B. Separate Classes or Series of Securities. An issuer that offers multiple classes or series of securities shall file a separate notice filing with the Commissioner and pay a separate fee for each class or series of securities.
C. Initial Notice Filing. An initial notice filing shall consist of:
(1) Form NF (Uniform Investment Company Notice Filing) or a copy of the investment company's registration statement filed with the SEC;
(2) Form U-2 (Uniform Consent to Service of Process) or, if this document has been previously filed with the Commissioner, a cross-reference to the Maryland file number of an effective notice filing with which the Form U-2 was filed;
(3) The name and CRD number, if any, of at least one broker-dealer or issuer agent that will effect transactions in the securities in Maryland;
(4) The fee required by Corporations and Associations Article, §11-510.1, Annotated Code of Maryland; and
(5) Any documents filed with the SEC that the Commissioner may request.
D. Response to Notice Filing.
(1) Notice to Issuer. Following receipt of a notice filing, the Division shall notify an issuer that its notice filing is:
(a) Effective;
(b) Effective pending SEC effectiveness; or
(c) Incomplete.
(2) Effectiveness. The Division shall notify an issuer that its notice filing is effective upon receipt in Maryland if:
(a) The notice filing is complete;
(b) The issuer's registration statement has been declared effective by the SEC; and
(c) No stop order is in effect and no proceeding is pending under Corporations and Associations Article,
11-503.1 and 11-513, Annotated Code of Maryland. (3) Notice Filing Effective Pending SEC Effectiveness.
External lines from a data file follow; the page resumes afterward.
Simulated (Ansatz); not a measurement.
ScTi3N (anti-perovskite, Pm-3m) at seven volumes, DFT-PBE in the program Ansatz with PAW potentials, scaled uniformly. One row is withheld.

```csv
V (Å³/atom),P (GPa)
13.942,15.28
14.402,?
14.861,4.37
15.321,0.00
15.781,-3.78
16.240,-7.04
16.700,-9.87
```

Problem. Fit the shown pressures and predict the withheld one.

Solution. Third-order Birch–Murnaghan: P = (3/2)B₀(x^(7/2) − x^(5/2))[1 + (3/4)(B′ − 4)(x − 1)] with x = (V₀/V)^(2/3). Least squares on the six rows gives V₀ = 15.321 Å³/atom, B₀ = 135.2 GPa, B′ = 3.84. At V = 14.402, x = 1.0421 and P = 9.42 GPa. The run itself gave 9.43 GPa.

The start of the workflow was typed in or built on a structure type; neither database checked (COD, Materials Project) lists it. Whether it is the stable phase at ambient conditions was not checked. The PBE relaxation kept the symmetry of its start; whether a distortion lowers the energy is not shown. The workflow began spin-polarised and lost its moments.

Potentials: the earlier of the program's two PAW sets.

(a) The Division shall notify an issuer that its notice filing is effective pending SEC effectiveness if:
(i) The notice filing is complete;
(ii) The issuer's registration statement has not been declared effective by the SEC; and
(iii) No stop order is in effect and no proceeding is pending under Corporations and Associations Article,
11-503.1 and 11-513, Annotated Code of Maryland. (b) An issuer shall notify the Commissioner when its registration statement is declared effective by the SEC.
(c) The notice filing in Maryland is effective in Maryland immediately upon SEC effectiveness.
(4) Incomplete Notice Filing.
(a) Notice of Deficiency.
(i) If a notice is incomplete, the Commissioner, before issuing a stop order under Corporations and Associations Article,
11-503.1 and 11-513, Annotated Code of Maryland, shall notify an issuer of the deficiencies in the notice filing that must be corrected in order to complete the notice filing. (ii) If an issuer cures the deficiencies in its notice filing, the Commissioner shall notify the issuer that its notice filing is effective or effective pending SEC effectiveness.
(b) Stop Order.
(i) If an issuer fails to cure the deficiencies in its notice filing within 15 calendar days of notification of the deficiencies, the Commissioner may issue a stop order suspending the offer or sale of the securities in Maryland under Corporations and Associations Article,
11-503.1 and 11-513, Annotated Code of Maryland. (ii) If, after the Commissioner issues a stop order, the issuer completes the notice filing, the Commissioner may vacate or otherwise modify the stop order and declare the filing effective.
E. Duration of Notice Filing.
(1) Investment Companies Other Than Unit Investment Trusts. An initial or renewal notice filing submitted for an issuer is effective until the last day of the issuer's fiscal year end, when it must be renewed under Regulation .06 or terminated under Regulation .07 of this chapter.
(2) Unit Investment Trusts.
(a) An initial or renewal notice filing submitted for an issuer is effective for a 1-year period from the date of effectiveness, and must be renewed under Regulation .06 or terminated under Regulation .07 of this chapter.
(b) The Division will run the effective period of the issuer's notice filing concurrently with the SEC effective period for the notice filing if:
(i) The issuer's SEC filing is already effective at the time the notice filing is made with the Division; and
(ii) The issuer requests that the Division set the Maryland effective period to run concurrently.
(3) SEC Termination. If, after an issuer's notice filing is declared effective in Maryland, the issuer's registration with the SEC terminates, the issuer shall terminate its notice filing under Regulation .07 of this chapter.
F. Amendment of Notice Filing.
(1) Filing Requirement. An issuer shall file with the Commissioner an amendment to the notice filing for any material changes in the information contained in the filing.
(2) Material Changes. Events requiring an issuer to amend its notice filing include, but are not limited to, changes in the:
(a) Fiscal year-end date;
(b) Name of the issuer or of a portfolio, series, or class of securities of the issuer; or
(c) Business form of the issuer.
(3) Change in Fiscal Year End-----Investment Companies Other Than Unit Investment Trusts. If an issuer changes its fiscal year-end date, the issuer shall:
(a) Submit a renewal notice filing at the end of its new fiscal year-end date in accordance with Regulation .06 of this chapter; and
(b) Pay a fee in accordance with Regulation .05 of this chapter.
(4) Filing Deadline. An issuer shall file amendments required by this section within 15 days of the event giving rise to the need to amend the filing.
G. Registration Requirement-----Nonpayment of Fees. Until October 10, 1999, if a notice filing is incomplete for nonpayment or underpayment of any fees required under Regulation .05 of this chapter and the deficiency is not remedied within 15 calendar days after notification is sent to an issuer, the Commissioner may require the registration of the securities under Corporations and Associations Article, §11-503, Annotated Code of Maryland.